Rep. Collin Peterson (D-MN-07) confirmed Saturday that he will vote against the articles of impeachment against President Donald Trump “unless they come up with something between now and Wednesday.”
“Maybe something will change. I doubt it,” Peterson told The Worthington Daily Globe after telling a crowd of dairy producers gathered for a Saturday event that he will vote against both articles of impeachment.
“The biggest problem I have with this is that you had people who have decided they’re going to impeach him, and now they spend a year trying to figure out how they can make a case for it. That’s backwards. I just don’t agree with this,” Peterson said in an interview.

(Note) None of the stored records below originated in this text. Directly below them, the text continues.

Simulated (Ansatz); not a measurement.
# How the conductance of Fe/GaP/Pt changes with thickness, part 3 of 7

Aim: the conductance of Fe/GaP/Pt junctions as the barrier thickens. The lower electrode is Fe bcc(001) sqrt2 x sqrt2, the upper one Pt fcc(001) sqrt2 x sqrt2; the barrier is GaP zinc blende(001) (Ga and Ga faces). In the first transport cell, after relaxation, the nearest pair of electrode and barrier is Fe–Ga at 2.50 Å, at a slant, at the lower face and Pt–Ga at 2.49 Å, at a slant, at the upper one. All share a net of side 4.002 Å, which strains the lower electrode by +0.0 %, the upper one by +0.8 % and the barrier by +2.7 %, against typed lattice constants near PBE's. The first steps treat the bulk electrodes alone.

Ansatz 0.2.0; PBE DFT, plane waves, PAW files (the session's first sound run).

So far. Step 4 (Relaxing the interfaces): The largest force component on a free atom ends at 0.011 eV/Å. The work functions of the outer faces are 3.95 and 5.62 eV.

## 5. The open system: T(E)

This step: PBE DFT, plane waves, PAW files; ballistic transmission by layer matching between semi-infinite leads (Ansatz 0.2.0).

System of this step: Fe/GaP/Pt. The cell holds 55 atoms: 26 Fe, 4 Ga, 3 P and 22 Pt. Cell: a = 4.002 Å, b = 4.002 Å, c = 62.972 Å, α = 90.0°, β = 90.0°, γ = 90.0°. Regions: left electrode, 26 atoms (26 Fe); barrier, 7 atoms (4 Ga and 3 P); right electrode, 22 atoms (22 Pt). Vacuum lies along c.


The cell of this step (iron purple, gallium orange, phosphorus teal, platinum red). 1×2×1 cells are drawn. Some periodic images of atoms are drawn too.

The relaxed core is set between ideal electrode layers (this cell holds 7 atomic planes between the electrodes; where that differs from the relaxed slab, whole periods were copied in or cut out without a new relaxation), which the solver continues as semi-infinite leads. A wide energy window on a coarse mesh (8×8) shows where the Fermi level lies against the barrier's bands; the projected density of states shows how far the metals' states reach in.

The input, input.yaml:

In regards to allegations that President Trump withheld funding from Ukraine, Peterson said that more than half the people in his district “think we shouldn’t do foreign aid in the first place.”
“So to convince them that holding up foreign aid is a big deal? They want to get rid of it,” Peterson continued. “We don’t have any firsthand information about what happened on that phone call. It’s all secondhand information. The whistleblower was secondhand information. The president has not committed a crime.”
Dem Rep. Collin Peterson will vote against impeachment
He says “it’s all second-hand information” and Trump “has not committed a crime” pic.twitter.com/si3d5S3Efr
— Jewish Deplorable 🇺🇸 (@TrumpJew) December 15, 2019
Peterson was one of two Democrats to vote against formalizing the impeachment inquiry. Rep. Jeff Van Drew (D-NJ-02), who joined Peterson in casting a dissenting vote, has reportedly told his staff that he plans to defect from the Democratic Party and join the Republicans.
President Trump won Peterson’s district by 30 points over Hillary Clinton in the 2016 election. Peterson, who now chairs the House Agriculture Committee, plans to wait until February to announce if he will seek a 16th term in Congress.
Peterson has represented the district since 1991, meaning he was around for the impeachment inquiry against former President Bill Clinton. He voted in favor of opening the inquiry against Clinton, but ultimately voted against impeaching.